The Northern Pacific Railroad runs through Nelson’s book, and she shows the efforts by Cooke to raise the investments necessary to fund its construction. Cooke envisioned a second transcontinental train that would run 50 miles north of the Yellowstone Basin. To make this vision a reality, Cooke also employed a public relations campaign that included his paying Congressman William Kelley to deliver a speech on the “Great Northwest” and sending painter Thomas Moran to join the Hayden Expedition to help capture the beauty of Yellowstone. In October 1871, Kelley urged Hayden to lobby for the creation of Yellowstone National Park, and less than a year later Congress passed the Yellowstone Act.
These are just a few examples of Nelson’s larger point about how the actions of Hayden, Sitting Bull, and Cooke affected each other: “Sometimes their paths crossed, and sometimes they collided.” But she also builds upon these individual connections to make a larger argument about federal power in the 1870s. Specifically, she juxtaposes the government’s “effort to protect its white and Black citizens” in the South with the effort to “force the assimilation of Native peoples” in the West. Nelson describes the work of the Joint Select Committee on the Condition of Affairs in the Late Insurrectionary States, which was established in the summer of 1871, and a subcommittee sent to South Carolina to investigate the Ku Klux Klan. She also describes the Committee on the Condition of Indian Tribes, which in 1867 concluded that in order for the United States to “more firmly” incorporate Western states and territories, the government would need to remove Indigenous peoples to reservations.

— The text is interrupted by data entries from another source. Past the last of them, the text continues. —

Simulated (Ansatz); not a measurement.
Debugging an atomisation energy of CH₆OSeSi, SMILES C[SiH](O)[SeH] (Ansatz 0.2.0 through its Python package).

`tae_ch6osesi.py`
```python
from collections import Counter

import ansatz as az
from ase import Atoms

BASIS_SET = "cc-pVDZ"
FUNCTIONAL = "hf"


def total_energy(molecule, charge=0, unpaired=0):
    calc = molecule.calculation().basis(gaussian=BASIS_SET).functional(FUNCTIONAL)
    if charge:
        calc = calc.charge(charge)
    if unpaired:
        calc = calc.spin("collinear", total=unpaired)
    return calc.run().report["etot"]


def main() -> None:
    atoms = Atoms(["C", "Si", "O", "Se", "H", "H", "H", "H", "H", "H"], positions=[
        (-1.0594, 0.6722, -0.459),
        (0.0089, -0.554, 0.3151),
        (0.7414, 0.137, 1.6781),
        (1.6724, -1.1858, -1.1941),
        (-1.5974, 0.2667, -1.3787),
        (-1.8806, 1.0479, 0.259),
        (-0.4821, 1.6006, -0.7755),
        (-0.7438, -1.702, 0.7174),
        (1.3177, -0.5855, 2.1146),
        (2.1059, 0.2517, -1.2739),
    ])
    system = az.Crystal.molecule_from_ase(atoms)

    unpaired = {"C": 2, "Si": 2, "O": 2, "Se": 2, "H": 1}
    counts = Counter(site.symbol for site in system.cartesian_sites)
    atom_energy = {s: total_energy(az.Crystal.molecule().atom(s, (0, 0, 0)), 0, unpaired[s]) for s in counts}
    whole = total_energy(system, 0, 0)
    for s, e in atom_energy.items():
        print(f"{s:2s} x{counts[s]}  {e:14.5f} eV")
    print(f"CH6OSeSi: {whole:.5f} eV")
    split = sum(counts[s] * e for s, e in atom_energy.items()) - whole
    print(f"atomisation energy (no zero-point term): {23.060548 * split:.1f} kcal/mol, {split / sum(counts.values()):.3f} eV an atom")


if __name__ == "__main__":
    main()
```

The connective tissue between reconstruction in the South and expansion in the West is not as strong as it is between Hayden, Sitting Bull, and Cooke, but that may result from the fact that Nelson’s goal here it not so much to capture a full picture of America in the 1870s, but rather to take the measure of Yellowstone’s creation by triangulating it with policies made in Washington, D.C. and implemented in the South. In this way, Nelson’s approach is like that of surveyor standing atop a mountain.
The work of the federal government in the South and in Yellowstone peaked in 1871 and 1872, but Nelson also devotes time to the denouement. Toward the end of the book, we learn about the Panic of 1873, the compromise of 1876 that led to the end of reconstruction efforts in the South, the death of Hayden due to complications from syphilis in 1887, and the murder of Sitting Bull in 1890. Given all of this, Nelson comments that it “seems extraordinary” that the government was able to exert power to “explore and preserve Yellowstone and to protect the civil rights of Black southerners.” Yet she also emphasizes the contradiction between fighting for civil rights while oppressing Native Americans. In this way, the geysers of Yellowstone revealed “that what lies beneath the surface in this nation is always threatening to explode.”
Nelson has expertly reconnoitered a key moment in the history of public lands in America, but her book is also an engaging read that seamlessly blends legal history with visual and cultural history.
Michael B. Gerrard, Jody Freeman, and Michael Burger, Editors
ABA Section of Environment, Energy, and Resources, 3rd edition, 2023
Reviewed by Madeline June Kass
In this 3rd edition of Global Climate Change and U.S. Law, the editors update and extensively expand their authoritative text on climate change law in the United States, keeping pace with the rapidly changing and expanding legal landscape. The book’s primary purpose, however, remains the same as in earlier editions—to help readers navigate this complex field. Editor Michael B. Gerrard (professor, and founder and faculty director of the Sabin Center for Climate Change Law, at Columbia Law School) begins the 3rd edition noting,
It is difficult to characterize U.S. climate law succinctly. The body of law relevant to climate change encompasses traditional pollution regulation, natural resources management, energy efficiency mandates and renewable energy incentives, land use and transportation planning, corporate disclosure, adaptation, and much more. The emerging regime is being created at every level and branch of government and through numerous private sector and voluntary programs. U.S. climate law is in some senses fragile and in others robust, and it is rapidly evolving. This volume aims to make clear its scope and complexity.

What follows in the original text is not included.